Westfarms Mall
This article and photos are courtesy of Nicholas DiMaio who runs The Caldor Rainbow
A buddy of mine, Marc Bramhall, extended the courtesy by presenting something of interest to me for my twenty-second birthday; a piece of relevant history. What better way to extend my 22nd year on earth to look back on one of the cultural influences of my lowely Farmington life such as Westfarms?

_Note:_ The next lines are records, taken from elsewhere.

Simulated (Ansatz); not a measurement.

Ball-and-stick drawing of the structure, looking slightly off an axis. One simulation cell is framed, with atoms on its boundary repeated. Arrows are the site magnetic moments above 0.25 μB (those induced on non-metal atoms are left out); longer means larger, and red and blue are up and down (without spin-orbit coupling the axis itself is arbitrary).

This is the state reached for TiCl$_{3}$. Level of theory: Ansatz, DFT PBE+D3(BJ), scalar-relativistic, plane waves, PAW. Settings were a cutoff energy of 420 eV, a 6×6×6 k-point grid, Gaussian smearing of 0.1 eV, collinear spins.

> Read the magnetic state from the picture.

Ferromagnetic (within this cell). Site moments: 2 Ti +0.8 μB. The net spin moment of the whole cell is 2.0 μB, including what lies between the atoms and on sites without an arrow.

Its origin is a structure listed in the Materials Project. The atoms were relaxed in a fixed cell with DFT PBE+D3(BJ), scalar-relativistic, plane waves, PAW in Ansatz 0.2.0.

Scouring eBay one day, Marc stumbled upon this vintage Westfarms post card, presumably predating to sometime in the mid-to-late 1970's around it's conception in 1974. A post card of a mall you say? Well, here's a testament to lost times and how much shopping malls and centers were the pride of American culture when my generation's parents were my tender age. Sadly, you're not going to find these like post cards of malls in any rest stops or [gasp] gift shops. Instead you might find one antiquated stock image of the Hartford skyline with some bad MS-paint job of the city's name written in magenta, a park (not Kinney Park I'd hope), maybe a bridge or something (as usual, clogged with all day and night traffic). All cultural divide aside (and "rising star" kerplunking), booming indoor malls of the 1960s and 1970s are been-there-done-that today; most of which have since submerged into the commonplace of everyday life of my product Gen X'ers. Kids today! They just don't appreciate these climate-controlled centers of past!
One of my grandest laments, in particular, is the absence of the fountain today. Those who remember the fountain remember not only it's wonder but also that mysterious gaping hole into nowhere where all the water recycled! Well at least that's what we thought as kids (and a little beyond; the mystery still lives). In 2002, Taubman ceased and removed the original atmospheric 1974-built fountain in favor of more, rather questionable spaced seating and couches for people to carry on mall banter.
The stage, frontage to the since gutted fountain, is present at Connecticut's other Taubman; Stamford Town Center, has become a table-and-couch lounge area which complements the new Starbuck's kiosk. An area which once displayed the ginormous, annual Christmas tree, still does a holiday theme, not quite to the same magnitude.
While the center court hasn't changed drastically beyond some minor cosmetic enhancements like most leftover Taubman malls still around: the removal of some of the signature Taubman "seating pits" like one seen here to the left which is understandable given the climate and failed socio-experimentation of the seating pit since. Others include newer, brighter center court tiles, plastic-ridged lining over the mid-levels, reflective silverish railings to replace the wood; all of which became a coming millennial template for all their centers no more than a short decade ago. The basic mold of the center is quite the same; generally unchanged, like the terrazzo tiling, and true to the classy earlier design.
Knowing my bend and fascination with '70's-era Taubman malls but specifically the junior one in my hometown; Westfarms. I've seen the mall adapt through the ages throughout my time, not quite as much as friends and family. My father also worked here shortly sometime around the vintage of this postcard (1975), in a department store Silverman's; since occupied by Brookstone and The Discovery Channel Store. Furthermore, my best friends' parents actually met here, dated and later married during a time this mall had a movie theater (now occupied largely by a restaurant; California Pizza Kitchen)! While I've only been here since '85, Westfarms' tenants have changed greatly into the widely preserved mold of the center today; not having stripped too much of its origins.